The open-source llama.cpp project, known for running large language models efficiently on consumer hardware, has tagged version b9360. The key change is a fix in `common` code that renames all environment variables to use a consistent `LLAMA_ARG_` prefix (merge #23778). This reduces confusion and potential conflicts when configuring models. The release also expands platform coverage significantly.

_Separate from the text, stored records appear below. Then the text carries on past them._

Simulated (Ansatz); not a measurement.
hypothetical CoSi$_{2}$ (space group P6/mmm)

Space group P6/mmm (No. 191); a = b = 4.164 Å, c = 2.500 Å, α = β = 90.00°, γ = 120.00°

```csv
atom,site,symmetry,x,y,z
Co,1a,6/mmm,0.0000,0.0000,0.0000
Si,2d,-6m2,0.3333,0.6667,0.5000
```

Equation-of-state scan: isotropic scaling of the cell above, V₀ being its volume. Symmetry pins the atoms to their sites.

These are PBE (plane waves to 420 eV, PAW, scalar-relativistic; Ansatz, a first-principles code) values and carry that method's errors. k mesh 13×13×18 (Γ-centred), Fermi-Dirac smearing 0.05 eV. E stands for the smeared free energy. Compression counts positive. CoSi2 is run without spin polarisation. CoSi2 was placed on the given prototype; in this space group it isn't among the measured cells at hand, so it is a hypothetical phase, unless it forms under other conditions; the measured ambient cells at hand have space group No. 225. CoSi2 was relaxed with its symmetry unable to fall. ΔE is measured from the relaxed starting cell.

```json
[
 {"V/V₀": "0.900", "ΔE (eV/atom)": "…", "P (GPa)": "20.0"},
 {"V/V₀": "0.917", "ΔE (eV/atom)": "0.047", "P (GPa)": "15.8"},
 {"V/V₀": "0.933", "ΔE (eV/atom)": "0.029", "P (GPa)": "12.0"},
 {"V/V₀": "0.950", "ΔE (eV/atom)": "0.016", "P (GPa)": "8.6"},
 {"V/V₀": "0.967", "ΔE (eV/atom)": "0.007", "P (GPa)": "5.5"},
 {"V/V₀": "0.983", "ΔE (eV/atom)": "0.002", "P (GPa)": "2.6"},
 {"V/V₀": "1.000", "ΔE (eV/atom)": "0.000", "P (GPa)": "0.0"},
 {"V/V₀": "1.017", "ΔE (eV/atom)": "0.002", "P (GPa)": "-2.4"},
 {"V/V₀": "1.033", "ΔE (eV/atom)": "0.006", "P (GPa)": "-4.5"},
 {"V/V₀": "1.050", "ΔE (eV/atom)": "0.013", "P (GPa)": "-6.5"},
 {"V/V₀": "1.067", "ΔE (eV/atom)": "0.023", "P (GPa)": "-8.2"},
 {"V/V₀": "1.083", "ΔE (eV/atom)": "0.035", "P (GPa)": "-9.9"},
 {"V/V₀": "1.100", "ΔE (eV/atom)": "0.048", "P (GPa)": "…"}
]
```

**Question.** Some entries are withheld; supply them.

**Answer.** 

Pre-built binaries are now available for macOS (Apple Silicon with optional KleidiAI acceleration, Intel x64), iOS XCFramework, Linux (x64, arm64, s390x) with Vulkan, ROCm 7.2, OpenVINO, and SYCL (FP32 disabled on x64), Windows (x64 and arm64) with CUDA 12/13, Vulkan, and HIP, plus Android arm64. Notably, builds for openEuler are marked as disabled. This broad support allows developers to deploy llama.cpp on diverse hardware, from edge devices to cloud GPUs.

Key Points
  • Environment variables now standardized with `LLAMA_ARG_` prefix to avoid naming conflicts.
  • New pre-built binaries for 15+ platforms including macOS, Windows, Linux (Vulkan/ROCm/OpenVINO), and Android.
  • Version tag b9360 includes CUDA 12 and 13 DLLs for Windows and experimental KleidiAI support on macOS.

Why It Matters

Simpler configuration and broader deployment options make llama.cpp more accessible for production AI inference across devices.